This isn't actually right, is it? APX hasn't been released, to my knowledge.


Formal reasoning about functional programs in terms of their (denotational) semantics is normal in a functional programming class (e.g. it's about a quarter of our mandatory-for-undergrads FP course).

Formal reasoning about imperative programs in terms of their (e.g. axiomatic) semantics is only in a grad-level course, and the programs you can reason about are really, really limited compared to the functional ones. (The last time I TA'd the FP class, one of the homeworks involved proving a simple compiler correct. When I took the grad course, I think the most complicated program we proved correct was selection sort.)

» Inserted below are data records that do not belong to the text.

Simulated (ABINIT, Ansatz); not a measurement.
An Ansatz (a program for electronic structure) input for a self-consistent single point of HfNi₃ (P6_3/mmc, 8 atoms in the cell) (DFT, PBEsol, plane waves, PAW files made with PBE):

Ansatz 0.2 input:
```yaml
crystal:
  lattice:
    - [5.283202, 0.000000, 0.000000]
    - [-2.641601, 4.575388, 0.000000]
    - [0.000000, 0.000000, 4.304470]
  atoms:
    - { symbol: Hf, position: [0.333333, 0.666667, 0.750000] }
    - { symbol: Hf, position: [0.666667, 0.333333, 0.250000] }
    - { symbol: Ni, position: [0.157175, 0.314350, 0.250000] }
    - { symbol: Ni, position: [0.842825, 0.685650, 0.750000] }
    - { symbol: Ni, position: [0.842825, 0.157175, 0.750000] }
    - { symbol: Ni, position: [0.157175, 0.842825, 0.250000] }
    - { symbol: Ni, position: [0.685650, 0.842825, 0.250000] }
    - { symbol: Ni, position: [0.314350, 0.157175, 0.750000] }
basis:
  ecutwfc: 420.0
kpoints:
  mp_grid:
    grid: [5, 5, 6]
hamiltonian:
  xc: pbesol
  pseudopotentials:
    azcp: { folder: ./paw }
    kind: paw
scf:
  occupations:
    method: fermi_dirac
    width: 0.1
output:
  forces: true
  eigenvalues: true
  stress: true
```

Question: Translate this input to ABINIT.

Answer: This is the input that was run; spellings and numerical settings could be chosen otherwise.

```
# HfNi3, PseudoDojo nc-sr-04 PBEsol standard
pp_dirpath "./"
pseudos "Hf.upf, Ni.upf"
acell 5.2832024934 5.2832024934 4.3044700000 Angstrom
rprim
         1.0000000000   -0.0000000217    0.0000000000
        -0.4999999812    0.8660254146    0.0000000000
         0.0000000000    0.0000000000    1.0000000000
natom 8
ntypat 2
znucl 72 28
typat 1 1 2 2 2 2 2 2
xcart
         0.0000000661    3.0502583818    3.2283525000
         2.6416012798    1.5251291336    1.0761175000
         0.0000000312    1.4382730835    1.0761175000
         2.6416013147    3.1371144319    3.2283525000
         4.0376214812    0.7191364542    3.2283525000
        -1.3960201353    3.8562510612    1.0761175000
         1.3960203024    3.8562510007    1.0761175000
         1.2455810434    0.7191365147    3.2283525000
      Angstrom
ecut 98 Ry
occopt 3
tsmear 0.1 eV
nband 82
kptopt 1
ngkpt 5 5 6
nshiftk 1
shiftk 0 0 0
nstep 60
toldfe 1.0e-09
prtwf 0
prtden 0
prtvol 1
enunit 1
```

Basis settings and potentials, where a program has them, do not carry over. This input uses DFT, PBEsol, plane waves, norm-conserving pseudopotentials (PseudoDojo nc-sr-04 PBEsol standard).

I think "reasoning about programs" is more computer-science than "writing programs," and choosing an imperative language signals that you're not emphasizing the former.


How would you recommend doing that sort of "subtyping"? _Generic and macros?


Yup. It's a lot saner in C++, but people who refuse to use C++ for political reasons can do it the ugly way using C11 or GNU C.


"political reasons"?

I switched from C++ to C because C++ is too complex and dealing with this complexity was stealing my time. I would not call this a "political reason".


C's simplicity is oversold, when taking into account that in practice it isn't the second edition of the K&R C book, adapted for ISO, rather a plethora of extensions, several standard revisions since 1989, zero care for security.

Dealing with security issues is one of my occupations, when having a DevOps role in project delivery, and I rather use that time elsewhere.


After wasting many hours of my life debugging C++ code, before switching to C, I disagree. The simplicity and explicitness of C is underappreciated.


If only it came along with a security mindset, unfortunately 50 years aren't enough to change language culture.


As if C++ had a security mindset:

void foo(std::vector<int> &x) { x[4] = 1; }

int main() { std::vector<int> x{ 0, 1, 3, }; foo(x); std::cout << x[4]; }


The difference being that all C++ compilers have an option to enable bounds checking on operator[]().

Additionally, until C++26, the way the standard is written, the legalese doesn't forbid the implementation to do bounds checking.

Now can you please enlighten us how to do the same with C arrays and strings, with bounds checking enabled, and why in 50 years WG14 has completely ignored the problem, including Dennis Ritchie proposal for fat pointers, until the government and industry pressure, and even now, I am quite curious if C2y will really bring any actual improvement.


You can use the bounds sanitizer at least with clang and GCC to get bounds checking for [] on arrays with C and this has been working for a long time. Also the legalese in c never forbid bounds checking, and there were various bound checking compilers already in the past. If you use your own libraries, you can easily do whatever you want anyway.


An answer that authors of cyber security laws are certainly going to be happy with.


I repeated your argument.


They even downvote people who suggest C++ :-). Doing this in C is such a colossal waste of time and energy, not to mention the bugs it'll introduce. Sigh!


Following that argument, c++ is also a colossal waste of time and energy and bugs when compared with Rust :D.


Eventually, when Rust finally catches up with C++ ecosystem, including being used in industry standards like Khronos APIs, CUDA, console devkits, HPC and HFT standards.

Until then, the choice is pretty much between C and C++, and the latter provides a much saner and safer alternative, than a language that keeps pretending to be portable macro assembler.


You can bind to C and c++ libraries just fine. There’s plenty of Rust bindings for Vulkan and CUDA, the canonical implementation of WebGPU is in rust.


Binding just fine isn't the same as taking part in the conversation of industry standards, and being shipped in vendor SDKs.

Requires manual work from people willing to put into the effort, lesser development experience reading documents written for other languages, no out of the box plugins for IDEs, or graphical debuggers support, e.g. CUDA as one such example.


Trolling about the choice of implementation language from a throwaway account is worth downvotes, yes. Doing a given task in a given language, simply for the sake of having it done in that language, is a legitimate endeavour, and having someone document (from personal experience) why it's difficult in that language is real content worth discussion. Choosing a better language is very much not a goal here.

> Please don't post shallow dismissals, especially of other people's work. A good critical comment teaches us something.